Jeff Saut: Life After Dow 10,000
Avoid playing the laggards in favor of the leaders.
Editor's Note: The following article was written by Raymond James Chief Investment Strategist Jeff Saut. It has been reproduced with permission for the benefit of the Minyanville community.
In Greek mythology, Sisyphus was the son of Aeolus, who was the King of Thessaly. Noted for being sly and evil, this cunning knave waylaid travelers and murdered them. After betraying the gods, Hades himself intervened and as punishment required Sisyphus, for all of eternity, to roll a huge stone to the top of a hill only to have it plunge back down just as it was about to reach the crest.
According to the dictionary, Sisyphus means “endless and unavailing, as labor or task.” Since mid-September there’s little doubt investors have felt the same frustration Sisyphus did as the media trumpeted the Dow Jones Industrial Average’s (DJIA) failed assaults on 10,000.
Last week, however, Sisyphus succeeded as the senior index legged past the 10,000 mark for the first time in more than a year, causing one Wall Street wag to ask: “Is this a breakout or a fake out?” (See Breakout or Fake Out?)

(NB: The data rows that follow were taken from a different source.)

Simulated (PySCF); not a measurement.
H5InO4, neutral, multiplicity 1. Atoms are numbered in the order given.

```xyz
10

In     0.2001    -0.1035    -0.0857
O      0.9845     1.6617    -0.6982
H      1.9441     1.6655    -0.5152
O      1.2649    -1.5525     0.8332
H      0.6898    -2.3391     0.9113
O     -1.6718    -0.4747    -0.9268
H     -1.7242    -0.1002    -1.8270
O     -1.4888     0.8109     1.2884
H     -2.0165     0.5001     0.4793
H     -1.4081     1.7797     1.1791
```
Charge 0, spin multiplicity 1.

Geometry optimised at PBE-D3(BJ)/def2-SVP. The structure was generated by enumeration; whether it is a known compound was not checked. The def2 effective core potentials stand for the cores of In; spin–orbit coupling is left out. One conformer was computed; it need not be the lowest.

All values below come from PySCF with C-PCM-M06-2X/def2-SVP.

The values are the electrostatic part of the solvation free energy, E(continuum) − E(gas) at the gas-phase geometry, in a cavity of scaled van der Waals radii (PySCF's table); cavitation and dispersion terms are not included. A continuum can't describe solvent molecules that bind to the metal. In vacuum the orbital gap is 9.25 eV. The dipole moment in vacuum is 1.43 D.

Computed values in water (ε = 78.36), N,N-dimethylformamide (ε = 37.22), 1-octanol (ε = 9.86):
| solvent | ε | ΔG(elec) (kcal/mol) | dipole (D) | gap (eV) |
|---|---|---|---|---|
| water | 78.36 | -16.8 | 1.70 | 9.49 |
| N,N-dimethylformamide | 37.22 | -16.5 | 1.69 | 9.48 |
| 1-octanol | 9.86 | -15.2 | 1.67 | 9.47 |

Nevertheless, many people continue to view the stock market’s advance with skepticism. As our technical analyst, Art Huprich, pointed out at Raymond James’ Vancouver conference last week, “both Jeff and I continue to get questions about DJIA 2700, or in some cases DJIA 400, as is being forecast by certain pundits.”
Worth considering, however, is that these same pundits have been forecasting those downside targets for 10 years. Still, the media trots them out, and subsequently my phone lights up with the question: “Do you really think this is a rally in a bear market; and, can the DJIA really go to 400?
To us it’s interesting that despite the monstrous rally in stocks, accompanied by extremely strong advance/decline statistics (see chart), the negative nabobs continue to call this a bear market “sucker’s rally!” 
Source: Thomson Reuters
While it’s true that markets can do anything, the real “suckers” have been the bears who didn’t employ adaptive asset allocation and consequently have “sat” out the seven-month rally.
Clearly, Raymond James disagrees with the bears’ assessment, having maintained the view that this is a new bull market since April. Moreover, participants got the Dow Theory confirmation of that “bull market” strategy in July, or August, depending on which levels you used for the Dow and the Transports.
Whether the current rally turns out to be a tactical bull market within the longer-term confines of a trading range market or the first leg of a new secular bull market remains to be seen. But, as Raymond James told Todd Harrison, our friend and founder of Minyanville, “Does it really matter?!” Indeed, as the title of Ned Davis’s legendary book reads, Being Right or Making Money?